During the class period, Alex and I will walk around to each of the posters and "grade" them, via talking with each of you about your projects. In particular, we will be looking to see how you have addressed the concerns we had from Milestone 1.

Remember, the point of these posters is to show your design idea in a scientific way. Think about the discussions we've had in class. Are you using the guidelines? If so, which ones? How is your data structured? What are the variables? What type are each? How are you handling that? How are you binding these to visual encodings? In what metaphor? Are you using a single view, or multiple views (and why)? Etc.

During this class period, it is important that your team members be present. At minimum, one team member MUST be present, with a good reason for the others not being there.

[3] Oct 22 - (35%) Project design document. Provide more detail (than the initial project description) about the purpose of the visualization system, who the users will be, and what data will drive the visualization. Describe the data attributes in detail. Next, show different designs for your problem, leveraging the work that you did for the poster session. Briefly explain the ideas behind each design. Finally, based on your work-to-date and feedback from the poster session, describe the design (or combination of design ideas) that you are leaning toward at this point in the process. (After this point you will settle on a design, and we will provide feedback to help with that.)

Format:
No page limit. However, you are allowed 2500-3500 words.
10pt font, double-spaced lines

General Outline:
Project Overview (~1-2 pages)
Describe the general purpose. What is the problem being solved? What is the motivation for solving it? What background is necessary to understand why this is an important problem? What prior work exists? Why is this a visualization problem, and not one that can just be computed/solved/ML/... This section should be primarily prose. 

Users, Tasks, and Data (~2-3 pages)
Describe the users and how they will use the system. Who is your intended user? How will the project benefit them? What tasks do they need to accomplish, and how does your system help support these tasks? What data are you using? How “big” is it (think observations and dimensions/attributes)? If you do this correctly, you should be able to refer to these tasks in later sections when explaining your designs. This section should be primarily prose, but may contain a few explanatory figures.

System Designs (~5-6 pages)
What designs have you explored and presented in the poster session, and what did you learn from the feedback? What was the rationale behind your initial designs? What strengths were identified, and what weaknesses? How are you encoding (visually) the data to allow users to perform their task? This section should contain several figures for your designs and explanatory text justifying the rationale for each.

Design Intent (~2-4 pages)
What is your current intended design? How did the feedback from the poster session lead you this design? What will you need to build to make this happen (e.g., database, web content)? How is this work distributed among your team members?

[4] Dec 1 (, week of) (20%)- Project demonstration. Each team will meet with the instructor and TA to demo their system and describe what they have done. You will need to bring two copies of a short tutorial document to the demo session. The document should be a few pages long and include the following items: team member names, problem description (1-2 paragraphs), screen shots of the user interface, brief description of the visualization and how it works, and a link to the web page for running the system, if applicable.
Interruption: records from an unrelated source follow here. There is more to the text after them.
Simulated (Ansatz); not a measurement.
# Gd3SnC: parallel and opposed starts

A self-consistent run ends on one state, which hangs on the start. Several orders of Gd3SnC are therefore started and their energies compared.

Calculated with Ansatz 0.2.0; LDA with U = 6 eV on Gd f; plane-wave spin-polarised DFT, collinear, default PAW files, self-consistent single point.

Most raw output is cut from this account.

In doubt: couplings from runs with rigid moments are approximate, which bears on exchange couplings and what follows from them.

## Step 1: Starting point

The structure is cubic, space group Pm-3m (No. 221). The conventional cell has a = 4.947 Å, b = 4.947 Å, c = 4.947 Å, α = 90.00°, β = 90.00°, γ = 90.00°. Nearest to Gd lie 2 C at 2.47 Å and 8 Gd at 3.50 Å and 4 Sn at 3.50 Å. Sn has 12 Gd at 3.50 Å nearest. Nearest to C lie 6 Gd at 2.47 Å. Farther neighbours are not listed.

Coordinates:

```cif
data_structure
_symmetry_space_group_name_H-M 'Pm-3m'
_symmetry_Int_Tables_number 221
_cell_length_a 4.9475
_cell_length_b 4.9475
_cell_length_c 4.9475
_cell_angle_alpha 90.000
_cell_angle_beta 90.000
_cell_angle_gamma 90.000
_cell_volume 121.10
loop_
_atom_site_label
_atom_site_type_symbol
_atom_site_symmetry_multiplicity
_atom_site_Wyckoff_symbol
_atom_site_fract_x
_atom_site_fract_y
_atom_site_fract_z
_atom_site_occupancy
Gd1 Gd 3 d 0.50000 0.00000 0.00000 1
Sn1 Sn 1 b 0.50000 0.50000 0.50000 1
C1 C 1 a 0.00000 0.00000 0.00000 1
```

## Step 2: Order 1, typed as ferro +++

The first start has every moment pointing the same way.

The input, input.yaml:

[5] Dec 9 (by 8:00pm) - (25%) System video. Create a 6 minute or less video that illustrates the capabilities and example use of your system. Provide a link to the file or the actual video file itself. Use .mov or .mp4 format.

Grading
We will evaluate the overall quality of your project, including all milestones and components. The midway project design document will be worth 35% of the total grade on the project. It is important that you make progress on the project quickly. This is doubly beneficial as it allows more time for your implementation.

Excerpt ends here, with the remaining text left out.